In Focus

In the long run...

Monday February 25, 2013 Dr Ganesh Nana

 

"In the long run we are all dead", is a much maligned phrase in the economic lexicon, made famous Keynes Keynes, J. M., A Tract on Monetary Reform, Macmillan, London, 1924. Perhaps even more scathing is the not-so-famous sentence that followed the more illustrious quote just mentioned.  In an equally wonderful turn of words, Keynes continued "Economists set themselves too easy, too useless a task if in tempestuous seasons they can only tell us that when the storm is long past the ocean is flat again."


To me, this reinforces that economists cannot, and should not, avoid the question of time in their analyses.  For one’s perspective of time is central to the identification of issues to be tackled, and potential solutions to be imposed.


So, let me put my prejudices front and centre.  I am a first generation New Zealander.  My parents recently became great-grand parents, so the family here is up to generation number three.  While I can’t talk for all the individual members of my family, I’m certain that looking several generations into the future my family will still be here.  For me, that was reinforced on the passing of my mother very recently, when decisions had to be made as to where we were going to take her.  And while it was entirely appropriate that we reunited her with her birthplace far away, it was non-negotiable that she also remained close to family, now, and for the future.

 

If you are here to stay then, I argue, the answers to many of the decisions we are now confronted with will be very different.  Indeed, the questions themselves may be very different.
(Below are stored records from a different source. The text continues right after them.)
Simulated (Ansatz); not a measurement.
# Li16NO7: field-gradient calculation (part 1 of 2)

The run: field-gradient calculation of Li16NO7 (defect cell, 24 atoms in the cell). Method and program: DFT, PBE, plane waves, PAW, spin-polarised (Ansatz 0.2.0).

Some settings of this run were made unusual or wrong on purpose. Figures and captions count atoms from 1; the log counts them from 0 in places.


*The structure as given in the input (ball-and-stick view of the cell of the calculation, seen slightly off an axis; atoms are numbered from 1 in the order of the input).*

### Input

And how does any of this relate to matters economic, or of business?  The bottom line for me is that all of the above reinforces to me that ‘we’ (as in the family) are here to stay.  And because I can say we are here to stay, this makes it relatively easy for me to take the long-term view of many decisions, and to value the benefits of my decisions even if those benefits did not arise until long into the distant horizon.


If you are here to stay then, I argue, the answers to many of the decisions we are now confronted with will be very different.  Indeed, the questions themselves may be very different.


There are many related matters here, but the perspective with which you approach certain decisions is relevant.  Take food and population.  The world’s human population recently topped seven billion.  The passing of this milestone reinforces the importance of discussion and debate around the sustainability of the use of resources – land, water, nutrients, energy, and the like.  And this is undoubtedly central to an economy, like New Zealand’s, that is based on the wise use of land and water resources.

 

We should be thinking carefully about consequences of our decisions for the next year, the next decade, the next generation, and the next century.

I use the word ‘wise’, advisedly.  The term wise, in my opinion, implies decisions that take into account impacts over lengths of time into the distant future.

 

I have heard (and it has been said to me directly (and, pointedly, in some contexts) by many Māori) that “Māori are here to stay, Māori are not going anywhere.”  Without doubt, these statements have resonated with me.  And I continue to ponder their implications.


They resonate with me because there is something innately significant about making decisions that have the potential to influence future generations.  Without doubt, influencing these decisions are far more exciting to me than being confronted with inane questions as to tomorrow’s OCR decision, or why did the NZ$ rise yesterday, or whether the recession is over or not ... and so on.


Because it is influencing decisions that have the potential to make a difference for future generations is what attracted me to economics in the first place.  This is what I define to be economics.  Because if you are here to stay, then critical decisions about resource use (how, where, when, and why) take on a significantly different complexion once you have decided to stay.  Rather than the archetypal coloniser whose sole goal is to wantonly pillage a land (and its accompanying resources) before departing, we should be thinking carefully about consequences of our decisions for the next year, the next decade, the next generation, and the next century.


And this is why I find great comfort in working with many Māori organisations and entrepreneurs over the past few years.  Of course, Māori have much to contribute to the development of New Zealand.  But, arguably, their critical contribution may well be in changing the time horizon over which business and economic decisions are made in Aotearoa.